But the benefits of school/business partnerships go both ways: Schools can provide businesses access to their future workforce and help businesses build goodwill in their communities, while improved schools help area businesses recruit and retain employees.

The forms of career education that businesses provide are as varied as the businesses themselves:

  • Southwest Airlines teamed up with CFES for Aviation Day to educate students across rural New York State about the growing number of good-paying jobs in the airline industry and how to prepare for them. During Aviation Day, Southwest organized activities tailored to different grade levels. These included aviation charades and leadership lessons based on the experiences of Bessie Coleman, the first African American woman to fly solo in the U.S.; a paper-airplane-making contest; a personal branding lesson in which students created a personal brand statement; and information sessions about opportunities in the airline industry.
  • Another corporate partner, Colgate Palmolive, annually enlists three dozen of its employees to share their different routes to college and career. TransPerfect employees also serve as mentors in six CFES schools in New York City, Florida, and Hawaii. Several local banks, including Champlain National, share tips with parents and students on paying for college.

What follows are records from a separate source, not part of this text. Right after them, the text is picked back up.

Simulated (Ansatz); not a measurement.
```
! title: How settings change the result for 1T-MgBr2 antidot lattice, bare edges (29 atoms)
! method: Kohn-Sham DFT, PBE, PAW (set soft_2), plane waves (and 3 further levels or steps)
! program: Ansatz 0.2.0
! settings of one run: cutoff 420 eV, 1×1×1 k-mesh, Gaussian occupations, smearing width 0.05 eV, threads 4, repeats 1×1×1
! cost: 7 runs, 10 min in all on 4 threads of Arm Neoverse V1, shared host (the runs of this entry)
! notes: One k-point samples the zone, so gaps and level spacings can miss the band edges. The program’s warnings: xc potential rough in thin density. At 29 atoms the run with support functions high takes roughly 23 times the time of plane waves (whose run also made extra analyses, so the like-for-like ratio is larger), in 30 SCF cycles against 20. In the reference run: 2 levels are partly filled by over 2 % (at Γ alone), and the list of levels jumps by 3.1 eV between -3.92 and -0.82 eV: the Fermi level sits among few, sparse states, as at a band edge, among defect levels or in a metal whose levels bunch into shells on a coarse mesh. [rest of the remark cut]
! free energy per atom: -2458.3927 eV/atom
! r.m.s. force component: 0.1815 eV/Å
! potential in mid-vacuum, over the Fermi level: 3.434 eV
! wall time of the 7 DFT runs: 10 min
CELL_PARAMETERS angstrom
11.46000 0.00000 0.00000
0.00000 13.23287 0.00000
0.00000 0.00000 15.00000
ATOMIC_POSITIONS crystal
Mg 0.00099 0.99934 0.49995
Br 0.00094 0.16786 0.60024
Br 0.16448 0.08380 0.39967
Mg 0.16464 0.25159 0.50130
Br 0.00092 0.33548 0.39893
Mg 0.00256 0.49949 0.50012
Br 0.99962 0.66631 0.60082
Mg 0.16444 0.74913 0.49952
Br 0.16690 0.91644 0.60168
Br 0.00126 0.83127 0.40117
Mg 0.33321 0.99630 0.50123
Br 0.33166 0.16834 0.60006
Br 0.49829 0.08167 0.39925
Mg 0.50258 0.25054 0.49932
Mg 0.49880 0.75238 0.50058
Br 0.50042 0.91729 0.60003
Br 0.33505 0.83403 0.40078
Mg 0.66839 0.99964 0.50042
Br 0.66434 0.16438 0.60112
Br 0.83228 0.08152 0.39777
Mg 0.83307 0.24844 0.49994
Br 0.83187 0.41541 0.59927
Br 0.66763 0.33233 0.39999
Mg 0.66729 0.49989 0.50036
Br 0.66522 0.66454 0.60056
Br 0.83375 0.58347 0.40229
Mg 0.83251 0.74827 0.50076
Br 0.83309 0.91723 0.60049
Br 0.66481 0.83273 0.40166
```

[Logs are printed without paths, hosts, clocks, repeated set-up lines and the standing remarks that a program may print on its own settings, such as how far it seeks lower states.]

These impactful programs have introduced hundreds of students to dream jobs they didn’t know existed and showed them how to start preparing for these careers. Business collaborations such as these can go a long way toward narrowing the gap between the growing number of promising jobs, especially in STEM, and the shortage of people qualified to fill them.

  1. Collaborating with colleges. College partnerships can open doors for students who have never been exposed to the college experience by providing students with role models, mentors, and information on college preparation, the application process, and more, while schools provide colleges with service and training opportunities for their students, as well as a pipeline of potential future students. Colleges can help cultivate career-path readiness in a number of areas:
  • Financial literacy: College partners can educate students on ways to pay for college (grants, scholarships, loans, etc.) and navigate the financial aid process (FAFSA completion, etc.).
  • College admissions guidance: College partners can offer guidance on timelines for applying to college and steps required for admissions, such as college research, application deadlines, financial aid and scholarship applications, planning for college, required courses, and test scores.
  • Introducing college terminology: College partners can familiarize students with essential college vocabulary (major, minor, loan, merit scholarship, athletic scholarship, etc.).
  • Engaging families: Building relationships and trust among families, particularly those that may be dubious that higher education, is essential for preparing students for success.
  • Increasing retention: Colleges can proactively take steps to ensure students succeed in college and attain degrees on time—this can begin long before students start college.

Here are examples of the different ways that postsecondary partners can help students become college-ready:

College Visits and Meetings
To become college-ready, students need frequent exposure to college—the earlier the better. Visiting college campuses, either in person or virtually, allows students to see themselves as college-bound while giving them the knowledge to make informed decisions about where to apply and ultimately enroll. Here are some of the many ways schools working with CFES have brought the college experience to their students.

Students get excited about potential careers when they visit companies like electric airplane innovator Beta Technologies  

Each year, 15,000 CFES students in grades 3-12 spend time on college campuses where they take tours, engage with college students, and meet with financial aid representatives, admissions administrators, and teaching faculty. A large-scale initiative to introduce students to college is the Sophomore Summit, an annual event in which 400 10th grade students from Central New York gather on a college campus for a day. Higher education leaders meet with the students in small groups and in college readiness sessions to introduce the ABCs of college.

  • Alumni days, where high school grads return to their old schools to share insights about college life, are a powerful way of making college feel attainable to underserved students. Alumni days are often held in early January, when college students are still home for the holidays.
  • CFES schools throughout the country celebrate college-readiness for an entire week. Activities include college rallies, college trivia contests, college poster contests, and visits from college students and faculty who talk with students about college life, paying for college, and the admissions process.
  • Every March, seniors from Kohala High School on Hawaii’s Big Island take part in the “Next Steps” meeting with University of Hawaii Hilo admissions and academic advisors to discuss the transition from high school to college.